A Ariane Core and RTL Hierarchy

We present here supporting material for the Ariane core which we investigate in IV-C. Figure 5 shows the high-level microarchitectural layout of the Ariane core to visualize better its complexity. This RISC-V open-source core pales in comparison with the complexity of a modern x86 or ARM processor and their far more sophisticated microarchitecture and optimization features.

Figure 5: High-level architecture of the Ariane core [77]
Figure 6: Illustration of the RTL module hierarchy of the Ariane core

Figure 6 illustrates the hierarchy of the RTL components of the Ariane core. This focuses strictly on the core and excludes all uncore components, such as the AXI interconnect, peripherals, the debug module, boot ROM, and RAM.
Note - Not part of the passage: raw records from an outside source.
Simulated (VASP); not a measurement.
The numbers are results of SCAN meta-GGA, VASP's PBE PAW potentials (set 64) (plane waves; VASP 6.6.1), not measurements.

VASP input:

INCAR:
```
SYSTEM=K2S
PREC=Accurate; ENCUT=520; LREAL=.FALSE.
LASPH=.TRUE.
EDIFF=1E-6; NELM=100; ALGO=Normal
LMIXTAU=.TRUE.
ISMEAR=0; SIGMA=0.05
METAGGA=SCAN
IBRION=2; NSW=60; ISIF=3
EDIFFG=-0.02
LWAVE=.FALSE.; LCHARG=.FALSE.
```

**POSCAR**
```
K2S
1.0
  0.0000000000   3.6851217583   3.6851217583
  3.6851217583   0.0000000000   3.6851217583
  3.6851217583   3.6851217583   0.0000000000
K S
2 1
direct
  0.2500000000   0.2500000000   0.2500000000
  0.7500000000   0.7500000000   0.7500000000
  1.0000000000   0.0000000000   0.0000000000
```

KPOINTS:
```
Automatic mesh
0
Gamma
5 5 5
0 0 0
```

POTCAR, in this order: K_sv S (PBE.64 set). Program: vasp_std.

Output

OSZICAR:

B Details on the Pulpissimo Bugs

In this appendix we discuss both some of our implemented bugs and the native bugs that were already in the SoC and discovered by some of the competition teams.

Bugs in crypto units and incorrect usage: We extended the Soc with a faulty cryptographic hardware processing unit which had a selection multiplexer to select between AES, SHA1, MD5, and the temperature sensor. A hardware processing engine operates in parallel independent of the main processing core of the chip. The mux itself was modified so that a race condition occurs if more than one enable bit in the status register is enabled, causing unreliable behavior in these security critical modules.

Furthermore, SHA-1 is an outdated cryptographic hash function. SHA-1 has not been considered secure since 2005 and has been compromised by a number of attacks and replaced over the years with SHA-2 and SHA-3 instead. This type of bug is not detectable by formal verification and requires expert specification and design decisions and manual inspection. This is strictly a specification/design issue and not an implementation bug, therefore it is out of the scope of automated approaches and formal verification methods. These are as good as the provided specification and security properties and cannot infer the intended security requirements, but only that the implementation matches the described security requirements.

Finally the cryptographic key used by this unit is stored and read from unprotected memory, which allows for possible untrustworthy access and secret key. The fact that there is no dedicated temperature register, and instead the temperature sensor register is muxed with the different crypto modules which operate at a different security level is also a potential threat. The temperature sensor register value can muxed as output instead of the crypto engine output and vice versa, all of which are illegal information flows, which could compromise the cryptographic operations.

input  logic [127:0] b,
...
aes_1cc aes(
  .clk(0),
  .rst(1),
  .g_input(b),
  .e_input(a),
  .o(aes_out)
  );
Listing 3: Incorrect use of crypto RTL: The key input for the AES (g_input) is connected to signal b. This signal is then passed through various modules until it connects directly to the L2 module.

Bugs in security modes: We have replaced the standard PULP_SECURE parameter in the riscv_cs_registers and riscv_int_controller files with a parameter named PULP_SEC which is always rigged at logical level "1", effectively disabling the secure mode checks for these two modules. Another security bug we have inserted is switching the write and read protections for the AXI bus interface, which causes erroneous protection checks for read and writes.

Bugs in the JTAG module: We have also implemented a JTAG password-checker and injected a multitude of bugs in it, including the password being hardcoded in the password checking file itself. The password checker also only checks the first 31 bits, which reduces the effort needed by an attacker to brute force the password. The password checker also does not reset the state of the correctness of the password when an incorrect bit is detected, allowing for repeated partial checks of passwords to end up unlocking the password checker. This is also facilitated by the fact that the index overflows after you hit bit 31, allowing for an infinite cycling of bit checks.